In 1912, a long, continued drought lasting from the middle of June until broken by the heavy showers of the present week, had combined with the earlier cold and backward spring to give corn, potatoes, sowed crops and even hay, to say nothing of pastures, a very bad start throughout Chautauqua County. The rains of Monday, Tuesday, Wednesday and Thursday of this week, which were especially severe south of Jamestown, had not reached into the grape belt and the conditions of extreme heat and dryness continued there with such intensity that it was affecting the outlook for grapes and the berry crop was in bad shape.

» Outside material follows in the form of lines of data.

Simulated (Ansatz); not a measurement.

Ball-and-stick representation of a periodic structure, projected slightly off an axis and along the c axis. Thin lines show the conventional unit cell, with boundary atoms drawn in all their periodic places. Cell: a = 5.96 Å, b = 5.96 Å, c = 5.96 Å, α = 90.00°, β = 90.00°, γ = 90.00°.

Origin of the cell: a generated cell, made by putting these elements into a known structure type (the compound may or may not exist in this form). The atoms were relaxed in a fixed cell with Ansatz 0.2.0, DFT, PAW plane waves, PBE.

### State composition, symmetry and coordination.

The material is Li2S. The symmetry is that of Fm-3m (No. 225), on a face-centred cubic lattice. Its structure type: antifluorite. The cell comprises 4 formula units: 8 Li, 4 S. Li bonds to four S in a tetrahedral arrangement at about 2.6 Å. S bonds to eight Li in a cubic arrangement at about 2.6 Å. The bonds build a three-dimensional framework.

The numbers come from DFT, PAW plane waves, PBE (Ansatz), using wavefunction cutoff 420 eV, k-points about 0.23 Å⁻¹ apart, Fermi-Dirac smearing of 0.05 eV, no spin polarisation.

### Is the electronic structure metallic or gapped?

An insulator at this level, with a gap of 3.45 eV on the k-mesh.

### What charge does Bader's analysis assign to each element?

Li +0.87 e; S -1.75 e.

Women's fashions were in a state of transition and the result was that a greater variety of styles might be seen than for many years. The pannier had been made to serve as name for a host of drapery movements that had little in common with the original pannier and there was a prevailing impression that the lower on the skirt this drapery movement was introduced the less did it detract from the slenderness of the silhouette. With some figures this was true, but oddly enough it was often the shorter and more bouffant pannier drapery that gave the impression of slenderness. The underskirt or main body of this skirt was clinging, narrow, limp and the short panniers were so evidently extraneous, that they did not detract the eye from the real outlines.
In 1937, naval authorities, directing a vast aerial search along the equator for Amelia Earhart and her navigator, missing 12 days, reduced the number of searching planes and indicated the hunt would be ended Saturday, July 17. Fliers of the aircraft carrier Lexington awaited passing of a tropical storm before resuming their "last chance" search for the aviatrix and Frederick J. Noonan, who disappeared on a flight from New Guinea to tiny Howland Island on July 2.
Al Hakes, prominent amateur golfer of Dunkirk was recently fined $15 for operating an unlicensed motorboat on Chautauqua Lake after his boat had struck and almost cut in two a rowboat in which a man and woman were riding off Bemus Point July 4. He appeared before members of the Chautauqua Lake Navigation Commission, Joseph D. Dornbarger, Matthew Taylor and Curtis A. Swanson. No one was injured in the crash.
In 1962, an order restricting use of water by all consumers in Jamestown was signed by Mayor William D. Whitehead. The order would be in force until the present emergency was over and the order canceled. It came in the wake of a month with no appreciable rainfall, resulting in a steady decline in the ground water level at the city's wells in the Cassadaga Valley. Banned was lawn watering, car washing, and hosing of sidewalks and driveways. Also banned was use of continuous flowing drinking fountains or ornamental fountains.
The vacation trip of two Colorado youths was forced to a temporary halt in Silver Creek by a New York State law which prohibited operation of motor vehicles by out-of-state residents under 18 years of age, even though duly licensed, unless accompanied by an adult driver. The car carrying the Colorado boys was stopped on Route 5, east of Silver Creek because of a noisy exhaust. After ascertaining that the boys were 17, the driver was cited for operating a motor vehicle without a license recognized as valid in this state. The boys were enroute to Connecticut to visit relatives. Their car was impounded and they were required to remain here until one of their relatives from Connecticut could be summoned to take over the driving for the rest of the way across New York state.
In 1987, a "NO" sign outside a home on Fairmount Avenue in West Ellicott was among about 50 that had been posted three consecutive days on two occasions to protest proposed construction of a five-lane highway in that part of the township. Opponents contended it would destroy the present character of the neighborhood.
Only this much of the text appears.